It is of no use to give a list of common errors, because each part of the country has its own bad points of dialect. The choirmaster should take his standard of English from the best preacher and reader he has the chance to hear, and endeavour to conform his boys to it.

But localisms are not the only faults. Boys are very apt to clip their words in chanting, to omit the smaller parts of speech altogether, and to invent new and meaningless sounds of their own. The most familiar parts of the service need frequent and watchful rehearsal to prevent this tendency. Chanting, as a rule, is much too fast, and the eagerness of the boys must be restrained in this direction.

In those rare cases where pronunciation and elocutional phrasing reach a high pitch of excellence, the music of the service makes a double appeal to the heart. It bears not only the charm of sweet sounds, but the eloquence of noble words.

CHAPTER VII.

SINGING BY EAR AND BY NOTE.

Many choirmasters maintain that, considering the short musical life of the choir-boy, it is not worth while to teach him to sing by note. The quickness of boys' ears for music, they say, is astonishing, while their memories are equally good. Between the two faculties—ear and memory—we are told that all things necessary are supplied. The boys, it is said, don't like theory, and it saves time and patience not to have to teach it to them.

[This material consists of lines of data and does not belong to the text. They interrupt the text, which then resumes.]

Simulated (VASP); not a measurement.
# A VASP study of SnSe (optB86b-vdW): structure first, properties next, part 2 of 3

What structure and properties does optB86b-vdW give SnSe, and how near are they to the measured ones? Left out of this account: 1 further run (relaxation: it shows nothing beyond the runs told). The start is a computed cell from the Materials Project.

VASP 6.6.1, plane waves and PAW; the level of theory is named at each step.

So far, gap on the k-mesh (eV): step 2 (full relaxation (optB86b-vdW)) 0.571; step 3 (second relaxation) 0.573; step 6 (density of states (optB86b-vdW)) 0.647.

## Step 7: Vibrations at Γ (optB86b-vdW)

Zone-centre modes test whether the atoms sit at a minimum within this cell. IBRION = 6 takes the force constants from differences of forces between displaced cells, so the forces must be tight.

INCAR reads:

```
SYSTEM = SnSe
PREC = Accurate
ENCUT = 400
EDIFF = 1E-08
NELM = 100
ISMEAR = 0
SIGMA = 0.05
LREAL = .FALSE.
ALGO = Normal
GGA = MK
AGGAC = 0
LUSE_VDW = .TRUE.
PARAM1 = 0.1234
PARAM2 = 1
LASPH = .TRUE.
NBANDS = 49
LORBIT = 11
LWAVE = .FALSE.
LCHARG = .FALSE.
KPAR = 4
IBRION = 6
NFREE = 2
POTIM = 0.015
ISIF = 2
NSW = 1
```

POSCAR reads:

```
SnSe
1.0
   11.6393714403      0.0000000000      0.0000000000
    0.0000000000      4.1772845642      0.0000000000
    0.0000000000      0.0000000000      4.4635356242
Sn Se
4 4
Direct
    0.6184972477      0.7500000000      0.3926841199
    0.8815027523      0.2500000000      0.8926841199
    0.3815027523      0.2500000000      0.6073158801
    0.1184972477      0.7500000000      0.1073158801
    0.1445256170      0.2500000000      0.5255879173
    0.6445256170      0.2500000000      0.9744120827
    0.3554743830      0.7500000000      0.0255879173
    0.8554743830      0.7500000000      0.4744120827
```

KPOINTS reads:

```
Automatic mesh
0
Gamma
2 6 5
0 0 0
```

I am altogether at issue with this view. I believe theory can be made interesting to boys, especially if the Tonic Sol-fa system is used, and that if they are taught sight-singing the choirmaster saves himself a vast amount of trouble. The after musical doings of the boys should also be considered, and whether they become tenors and basses, or take to an instrument, the power to read music will be a happiness through their whole lives.